Why Merle Haggard's Family Didn't Approve Of Music

Merle Haggard was one of the most authentic faces and voices of outlaw country. With badass anthems such as "Mama Tried," "The Bottle Let Me Down," and "The Fightin' Side of Me," he earned a devoted following, singing songs for and about working-class people and the struggle of trying to get by in a world that didn't seem to give a damn about them. He was close friends with and admired by other Golden Age of Country deities such as Willie Nelson, George Jones, and Johnny Cash.

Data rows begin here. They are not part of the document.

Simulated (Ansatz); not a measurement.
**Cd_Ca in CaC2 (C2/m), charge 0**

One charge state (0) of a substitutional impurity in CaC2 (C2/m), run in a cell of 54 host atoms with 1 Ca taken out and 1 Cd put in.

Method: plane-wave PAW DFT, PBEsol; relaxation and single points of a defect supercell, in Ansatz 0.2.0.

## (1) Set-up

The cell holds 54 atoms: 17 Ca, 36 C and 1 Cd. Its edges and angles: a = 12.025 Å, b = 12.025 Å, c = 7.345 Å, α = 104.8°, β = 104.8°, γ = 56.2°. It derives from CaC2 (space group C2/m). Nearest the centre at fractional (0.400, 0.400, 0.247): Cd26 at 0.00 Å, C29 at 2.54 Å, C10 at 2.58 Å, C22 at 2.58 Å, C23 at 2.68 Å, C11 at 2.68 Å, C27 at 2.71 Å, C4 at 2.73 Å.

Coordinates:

In his 1981 biography, "Sing Me Back Home," he discussed his relationship to music (via his official website): "Like a dear friend, it's puzzled me at times, but never disappointed me. Like a good woman, it's given me comfort and pleasure, and asked only respect and attention in return. Like a religion, it has offered me a reason for being when other things have slipped away. But most of all, it has become an extension of my feelings, allowing me that little piece of immortality everybody dreams about." But as a child, a career in music seemed virtually unthinkable.

Heathens and Rebels

According to Rolling Stone, Merle Haggard grew up in Oildale, California (just outside the famed Bakersfield) in a railroad boxcar that his dad, James, turned into a mobile home for the family of five. Haggard described his father as gentle, and putting people at ease, whereas his mother, Flossie, was more stoic and serious — as well as a pious member of the conservative Church of Christ. Before falling in love with and marrying Flossie, James had played fiddle in honky-tonk bars, but decided to hang that up when Flossie expressed her opinion that playing that kind of music was for heathens and rebels (per GQ).

To present a united front with his wife, James ostensibly disapproved of playing music too, yet young Merle saw something in his father's eyes that said differently. "Sometimes I'd toss in bed at night and wonder what it was Daddy wanted out of life," Haggard said (via Rolling Stone) "I got to thinking that he must have dreams he was letting go by and I knew he had great love for music, but he didn't seem to work at it much." When his dad died tragically too soon of a stroke, 9-year-old Merle began rebelling, hopping trains, playing fiddle and guitar, and started on the path to a life in music. Just as his Daddy most likely had wished for himself before giving it all up to lovingly raise his family.